The original "Waco Post Office" and the "Peoples Bank of Waco." This building is one of the oldest structures in Waco and has been restored by the McNeely Family.
This building was once the Agricultural Building for Waco School. It now serves as the Town Hall. Inside you will find the Mayor and clerk's offices, the town board meeting room and a large shop and storage area. The building sits at the intersection of A.W. Black St and Dodd St. The Town Board
recently completed extensive exterior renovations to the building by replacing all the windows, adding new soffits and fascia and new guttering.
HISTORIC WACO PHOTO GALLERY
Macedonia Missionary Baptist Church sits on the site where Waco Academy opened in 1883. Waco Academy changed names several times over the years, and the building sat vacant for several years after it finally closed as a 5th and 6th grade school in 1983. The property changed hands several times before Macedonia Baptist Church purchased it and turned it into a huge campus with a growing congregation. Although renovations have been numerous, including repairs following a large damaging fire in the old classroom structure, if you look closely you will recognize the old school building.
The Town Hall meeting room used by the Waco Town Board recently underwent renovations. Supplies and labor were donated in memory of former Waco Alderman John Barrett, Sr. who served 1968 - 1976. The council chairs were donated by United Technologies Corporation.

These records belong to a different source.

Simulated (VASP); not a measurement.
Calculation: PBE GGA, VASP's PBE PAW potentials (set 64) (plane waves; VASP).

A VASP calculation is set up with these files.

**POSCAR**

The original sign for the Waco Milling Company, still standing and located just behind the current Waco Post Office.
Waco Baptist Church was originally called Capernaum Church and opened in 1842 about a mile south of Waco. It was the first church established in Cleveland County. In 1887 the church elders decided to move the church to the Town of Waco to be closer to the railroad. The wooden church building was built on property obtained from local physician, Dr. Noah A. Goode, and served the congregation well for the next 50 years. In 1940 the wooden church building was razed to build a new, more modern, brick structure which still stands today.